Philosophy of mind has never been a branch I've done much with, and I only did the most basic epistemology as an undergrad. But I've become more interested in Theory of Mind, especially the practical business of how children develop it and when, as I've watched the process occurring in my daughter. It's a fascinating process, and some moments really stick out as "wow" moments. I remember very clearly the day I managed to teach my daughter her name (because I have shamelessly documented her life, I even have a video of it!). Sshe was in the bathtub, and I pointed to her, and said "Gweni", pointed to me, and said "mommy", and pointed to the livingroom (where dad was) and said "daddy". After a few repetitions, she started pointing to herself and shrieking "Genni, Genni!" This happened on a Tuesday or Wednesday -- and on Saturday the word "mine" entered into her vocabulary. It was like having a name was the catalyst for differentiating herself (from me? from the rest of the world? I'm not sure) and now there was something differentiate to which things could belong. Fascinating. She'll be five in November, and has been meeting all the false-belief/Sally-Ann milestones appropriately along the way. I was gone for two weeks in July, and a few weeks later she was trying to tell me that the park near our house could be reached by turning down a particular street. This wasn't true, and I was trying to gently point out that I didn't think she was right, and she promptly squashed me, "You don't know! I went with dad! You weren't there! You don't know!" So she clearly can differentiate what I know from what she knows.
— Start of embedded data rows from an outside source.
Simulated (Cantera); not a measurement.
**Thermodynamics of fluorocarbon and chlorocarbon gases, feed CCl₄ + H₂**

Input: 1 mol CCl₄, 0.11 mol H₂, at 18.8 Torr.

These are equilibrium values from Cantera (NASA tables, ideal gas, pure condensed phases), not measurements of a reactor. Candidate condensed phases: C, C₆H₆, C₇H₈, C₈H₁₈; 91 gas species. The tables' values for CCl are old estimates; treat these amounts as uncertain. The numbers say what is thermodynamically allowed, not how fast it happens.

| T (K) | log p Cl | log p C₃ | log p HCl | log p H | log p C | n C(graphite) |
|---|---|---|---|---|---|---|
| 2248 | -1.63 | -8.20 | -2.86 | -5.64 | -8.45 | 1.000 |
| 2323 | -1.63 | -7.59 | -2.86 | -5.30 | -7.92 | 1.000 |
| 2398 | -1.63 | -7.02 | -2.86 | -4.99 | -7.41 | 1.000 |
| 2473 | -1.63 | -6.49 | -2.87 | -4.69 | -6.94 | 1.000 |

Watching the process by which a child becomes a person is strange in that I can see it happening but it's hard to point out what it is that is happening: What, exactly, is my evidence, other than little anecdotes like the above, that she is indeed developing a mind, a mind distinct from my own? The more I think about it, the more I've come to the conclusion that my personal stance towards the existence of other minds is party agnostic and partly pragmatic: I don't have any evidence that they don't exist, but I also don't have any evidence that they do. However, life goes much smoother if I act as if other humans are in fact persons; it's a convenient fiction to adopt.
But then this makes me think: What if that is what "having a mind" really is -- people acting as if you do? If everyone is adopting this practical fiction, then does it make a difference whether other minds (or even our own minds) exist? That other people are persons too? What happens, then, if we extend this from human persons to non-human persons? I was recently co-writing a paper with a friend on concepts of 'rationality' as it appears in AI, cognitive science, game theory, and philosophy. He's on the AI side of things, and a lot of our skype conversations consisted of me throwing up my hands and wailing "But what is it they think they're doing? How can they know if they've succeeded if they haven't even defined their success conditions?" It frustrated me to no end that it seemed to me, as an outsider, that AI people don't even know how to identify if they've succeeded. But perhaps that doesn't actually matter: Maybe AIs achieve personhood/acquire a mind at the point in which we treat them as if they have achieved personhood/acquired a mind. I was in Prague last year for a one-day workshop, and had a free day which I spent wandering the city. I spent a good twenty minutes at one of the castle gardens watching a small robotic lawn mower. It was operating according to a pretty crude algorithm, in that it would go straight forward until it bumped into a wall or tree or other obstacle, then it would back up a few feet, rotate a set number of degrees, and continue forward. At one point, it had gotten boxed in between two corner walls of the garden and a tree. All it needed to do was shift a very slight amount and then it could've gotten out around the tree. But instead, it kept shifting by too large an angle, and then running into one of the obstacles. I watched as a growing crowd of people gathered to watch it, and then they started offering it encouragement. "Come on, little guy, you can do it! Keep trying! Oooh, so close! Try again!" It was really bizarre how easily they personified it. I was reminded of this encounter yesterday when I saw the headline "People will lie to robots to avoid 'hurting their feelings'". Does it matter if the robot has feelings that can be hurt? Or is what matters that we treat it as if it does? Does it matter if other humans have feelings that can be hurt? Or is what matters that we treat them as if they do?
Maybe there's nothing more to being human than being anthropormorphised by other humans.